Figure 4: Illustration of explicit mesh-level loss.

Our topological unification framework enables direct supervision on mesh attributes, _i.e_., topology, vertex positions, and surface orientations, as illustrated in Fig.[4](https://arxiv.org/html/2603.24278#S3.F4 "Figure 4 ‣ 3.2 Explicit Mesh-Level Loss ‣ 3 Method ‣ TopoMesh: High-Fidelity Mesh Autoencoding via Topological Unification"). Rather than supervising intermediate representations such as SDF values, our losses operate directly on the output mesh. Topology is supervised via occupancy o at grid corners, while vertex and normal losses drive the optimization of all geometric parameters (u, \alpha, \beta, \delta) to produce accurate geometry.

Topology Loss. We supervise occupancy o at grid corners with Binary Cross-Entropy (BCE) Loss against the ground-truth signs o_{\text{gt}}:

\mathcal{L}_{\text{topo}}=\text{BCE}(o,o_{\text{gt}})(6)

Vertex Loss. To supervise vertex placement, we apply L1 loss directly on vertex positions v against ground-truth positions v_{\text{gt}}.

\mathcal{L}_{\text{vert}}=\text{L1}(v,v_{\text{gt}})(7)
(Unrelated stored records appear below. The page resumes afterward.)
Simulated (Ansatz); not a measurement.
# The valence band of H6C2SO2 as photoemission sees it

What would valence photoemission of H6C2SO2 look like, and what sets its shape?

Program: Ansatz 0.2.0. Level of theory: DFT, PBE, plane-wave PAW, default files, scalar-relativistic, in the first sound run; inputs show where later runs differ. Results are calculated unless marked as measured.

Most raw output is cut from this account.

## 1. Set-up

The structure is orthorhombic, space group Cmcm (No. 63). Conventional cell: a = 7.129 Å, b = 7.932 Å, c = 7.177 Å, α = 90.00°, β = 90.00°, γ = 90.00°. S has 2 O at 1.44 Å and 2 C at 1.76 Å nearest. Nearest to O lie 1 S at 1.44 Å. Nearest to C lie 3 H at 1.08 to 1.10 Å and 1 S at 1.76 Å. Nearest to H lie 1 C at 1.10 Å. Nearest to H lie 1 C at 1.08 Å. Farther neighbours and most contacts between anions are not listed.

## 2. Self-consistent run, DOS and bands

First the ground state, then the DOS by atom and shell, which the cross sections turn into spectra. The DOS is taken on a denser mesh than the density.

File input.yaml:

Normal Loss. To supervise surface orientation and quad triangulation, we apply L1 loss on face normals n. DMC produces quadrilaterals, which FlexiCubes triangulates using the \gamma parameters. However, FlexiCubes employs different triangulation strategies: splitting each quad into four triangles during training but only two during inference. To provide supervision for the finer triangulation, we duplicate each ground-truth triangle to supervise its corresponding pair of predicted triangles, as illustrated in Fig.[4](https://arxiv.org/html/2603.24278#S3.F4 "Figure 4 ‣ 3.2 Explicit Mesh-Level Loss ‣ 3 Method ‣ TopoMesh: High-Fidelity Mesh Autoencoding via Topological Unification"):

\mathcal{L}_{\text{normal}}=\text{L1}(n,n_{\text{gt}})(8)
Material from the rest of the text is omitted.